An employee brought an action for damages for wrongful dismissal against his employer. The company had sought to terminate his employment early, as it was entitled to do under his contract, on making certain payments in lieu of notice. But it had already indicated its intentions six months before the action was started.
The employee wished to rely on the negotiations that had taken place six months earlier, as part of his evidence that he had been wrongfully dismissed, but the company argued that those were ‘without prejudice’ and therefore should not be allowed as evidence.
The ‘without prejudice’ rules says that offers made as part of negotiations when a dispute is underway and genuinely aimed at settlement of the dispute, are not generally admissible in evidence if negotiations fail and the parties end up going to court. The aim is to encourage offers that might result in settlement by removing the fear that they will subsequently be used against you.

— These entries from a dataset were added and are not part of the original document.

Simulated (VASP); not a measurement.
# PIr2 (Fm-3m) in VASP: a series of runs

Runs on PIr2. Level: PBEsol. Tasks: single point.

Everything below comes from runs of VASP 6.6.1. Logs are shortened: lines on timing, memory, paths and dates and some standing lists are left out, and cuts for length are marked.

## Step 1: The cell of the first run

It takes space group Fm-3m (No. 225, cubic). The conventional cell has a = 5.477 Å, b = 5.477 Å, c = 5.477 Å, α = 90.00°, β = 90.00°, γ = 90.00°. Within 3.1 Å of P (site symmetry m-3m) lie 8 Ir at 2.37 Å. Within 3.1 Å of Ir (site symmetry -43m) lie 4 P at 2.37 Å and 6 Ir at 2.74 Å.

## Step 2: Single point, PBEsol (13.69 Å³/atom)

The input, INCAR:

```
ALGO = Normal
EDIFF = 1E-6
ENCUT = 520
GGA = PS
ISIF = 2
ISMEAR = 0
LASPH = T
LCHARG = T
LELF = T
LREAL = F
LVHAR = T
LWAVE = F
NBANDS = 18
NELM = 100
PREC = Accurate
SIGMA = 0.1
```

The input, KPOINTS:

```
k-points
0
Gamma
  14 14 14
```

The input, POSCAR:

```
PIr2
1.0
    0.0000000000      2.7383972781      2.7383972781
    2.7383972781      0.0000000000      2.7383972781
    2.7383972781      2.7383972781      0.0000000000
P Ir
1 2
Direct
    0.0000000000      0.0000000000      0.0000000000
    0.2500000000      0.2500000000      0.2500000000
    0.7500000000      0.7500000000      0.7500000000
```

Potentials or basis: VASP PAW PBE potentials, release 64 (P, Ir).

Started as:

The judge at first instance decided that the ‘without prejudice’ rule did not apply, because litigation had not yet started or been threatened; however, the Court of Appeal overturned that decision, stating that the subject matter of the negotiations, and not the timing of them, was the determining factor; the issue was whether the parties would have been clearly conscious of the potential for litigation if they could not resolve the dispute by those negotiations.
Businesses conducting long-term negotiations with employees should consider carefully whether there is potential for litigation if the negotiations fail. If there is any doubt, take advice on whether they are ‘without prejudice’.